Firstly, the ECJ expanded the applicability and the scope of EU fundamental rights by expanding the right to equal pay, through its broad interpretation of what constitutes ‘pay.’ Because Defrenne II led to litigations on the right to equal pay in national courts of the Member States, the ECJ began to have a growing body of case law to define what is ‘pay’. The ECJ has held regular wages as well as many other related kinds of remuneration as ‘pay’. For example, in Garland (1982), although retirees are no longer employed, the ECJ held that special travel facilities that retirees are entitled to use are ‘pay’ because special travel facilities are the benefits arose from their past employment. In Lewen (1999), the Court held that a Christmas bonus constitutes ‘pay’. In Kowalska (1990), a severance grant was recognized as ‘pay.’ Even though a severance grant was paid on termination, not during employment, it is ‘pay’ because a worker receives such a grant by reason of his or her employment. In Seymour-Smith (1999), the Court even viewed compensation for unfair dismissal as ‘pay’ because the compensation was meant to replace wage that the employee would have received had he or she not been unfairly dismissed.

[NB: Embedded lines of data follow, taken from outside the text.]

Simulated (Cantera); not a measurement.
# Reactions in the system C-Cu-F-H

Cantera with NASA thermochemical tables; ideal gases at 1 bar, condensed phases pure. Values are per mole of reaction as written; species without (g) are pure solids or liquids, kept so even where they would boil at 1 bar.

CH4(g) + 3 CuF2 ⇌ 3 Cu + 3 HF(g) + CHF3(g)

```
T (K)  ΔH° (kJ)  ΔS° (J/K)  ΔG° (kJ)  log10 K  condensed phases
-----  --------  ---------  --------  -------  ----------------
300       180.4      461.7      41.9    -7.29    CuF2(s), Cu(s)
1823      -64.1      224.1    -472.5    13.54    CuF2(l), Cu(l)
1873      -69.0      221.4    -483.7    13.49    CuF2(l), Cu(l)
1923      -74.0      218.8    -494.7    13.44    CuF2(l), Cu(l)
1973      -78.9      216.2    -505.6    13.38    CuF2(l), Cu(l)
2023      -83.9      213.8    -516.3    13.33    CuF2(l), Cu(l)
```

The Court further expanded the scope and applicability of the equal payment right by holding that even occupational pensions may constitute as ‘pay.’ In Defrenne I, in which Belgian Court referred Ms. Defrenne’s case for preliminary ruling to the ECJ, the Court held that social security benefits and pension schemes that have the characteristics of social security benefits are not ‘pay.’ Regardless of the ruling of Defrenne I, the Court included some occupational pension schemes into the realm of Article 119 right. In Bilka-Kaufhaus (1986), the Court held that a supplementary occupational pension scheme was ‘pay,’ not social security; an agreement between the employer and the employee staff committee, not the statute, governed the scheme, and the employer completely financed the scheme. Even if the employer arranged the scheme in a way to correspond to the statutory social security scheme, the Court considered this fact as irrelevant to the analysis. Even more far-reaching judgment is Barber (1990). Notwithstanding the derogation of Directive 86/378/EEC on equal treatment in respect of occupational pensions, the Court ruled that even a private occupational pension scheme that was meant to directly substitute and to fulfill the obligations of the statutory scheme would constitute ‘pay’, not social security.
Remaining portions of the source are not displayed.